Text Analysis Tools: Architectures and protocols Type
King's College London
King's College London
Florida Atlantic University
University of Bergen, Norway
University of Virginia
Harold Short, Chair
There has been considerable concern in recent years at the absence of text
analysis tools that can take advantage of the intellectual effort that goes
into encoding. Thus, while there are now large collections of encoded texts,
with the number continuing to grow rapidly, there has been little
corresponding development of the 'next generation' of tools such as OCP,
TACT and others that would enable humanities scholars to exploit fully the
intellectual investment represented by these collections. Browsing and
searching is the limit of what can readily be done in most cases.
This concern has resulted in a number of meetings, discussions and
initiatives on both sides of the Atlantic over a number of years. There have
been papers, panels or BOF sessions at many ACH-ALLC conferences, going back
at least to Georgetown in 1995. There were two meetings held at Princeton,
organised by Susan Hockey when she was at CETH. Following the ALLC-ACH 98
conference in Debrecen, the 'ELTA' software initiative was launched to
promote discussion and the exchange of ideas. Related to this, during the
past year a series of meetings and workshops has been organised aimed at
establishing a framework and a set of open specifications that would enable
collaborative tool development to proceed.
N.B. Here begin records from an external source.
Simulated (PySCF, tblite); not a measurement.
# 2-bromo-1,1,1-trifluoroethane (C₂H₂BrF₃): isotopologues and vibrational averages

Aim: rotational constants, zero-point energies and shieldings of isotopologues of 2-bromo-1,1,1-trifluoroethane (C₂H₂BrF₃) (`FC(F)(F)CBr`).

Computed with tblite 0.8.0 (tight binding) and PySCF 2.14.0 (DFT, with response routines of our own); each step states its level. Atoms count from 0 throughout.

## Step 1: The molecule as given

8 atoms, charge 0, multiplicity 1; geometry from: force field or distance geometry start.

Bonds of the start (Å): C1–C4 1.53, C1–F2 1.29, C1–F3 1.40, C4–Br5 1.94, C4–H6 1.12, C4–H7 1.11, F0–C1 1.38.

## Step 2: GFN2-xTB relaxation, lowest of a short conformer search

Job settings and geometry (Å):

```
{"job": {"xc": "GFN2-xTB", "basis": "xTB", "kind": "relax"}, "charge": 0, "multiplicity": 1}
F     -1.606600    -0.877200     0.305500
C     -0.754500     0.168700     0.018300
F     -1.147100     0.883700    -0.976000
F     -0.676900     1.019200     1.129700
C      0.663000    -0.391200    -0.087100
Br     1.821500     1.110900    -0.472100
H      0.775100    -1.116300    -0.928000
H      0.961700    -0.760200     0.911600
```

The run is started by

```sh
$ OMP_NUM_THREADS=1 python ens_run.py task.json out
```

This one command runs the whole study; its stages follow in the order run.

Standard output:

There appears to be general perception that in this area it is unlikely that
commercial software developers will create systems to meet scholarly needs
that are (a) affordable and (b) capable of the kind of modification and
tuning that will enable scholars to push these approaches to the limits that
are necessary. It seems likely therefore that the most effective model will
be one that enables scholars and information professionals in higher
education to develop software independently but collaboratively.
The papers in this panel session arise in part from some collaborative work
carried out in Europe, focused on a workshop in Bergen in October 1998,
hosted by Manfred Thaller, which brought together humanities computing (and
historical computing) specialists and computational linguists. In part they
arise from a workshop held at King's College London in January 1999, which
brought together European and North American specialists. In both workshops
the emphasis was on exploring underlying models and structures rather than
on applications or user needs. This session is also informed by recent
transatlantic collaborative activity aimed at initiating practical
After the presentation of the two formal papers, there will be a brief report
on the ELTA initiative. It is intended that there should be a good amount of
time for open discussion before the close of the session. The URL for ELTA
A New Computing Architecture to Support Text Analysis
Over the past year a small group of researchers and developers have
been designing a general architecture into which a wide range of
text analysis tools could fit. This proposed architecture is
designed to respond both to recent developments in technology and to
developments in textual encoding of the kind represented by the TEI.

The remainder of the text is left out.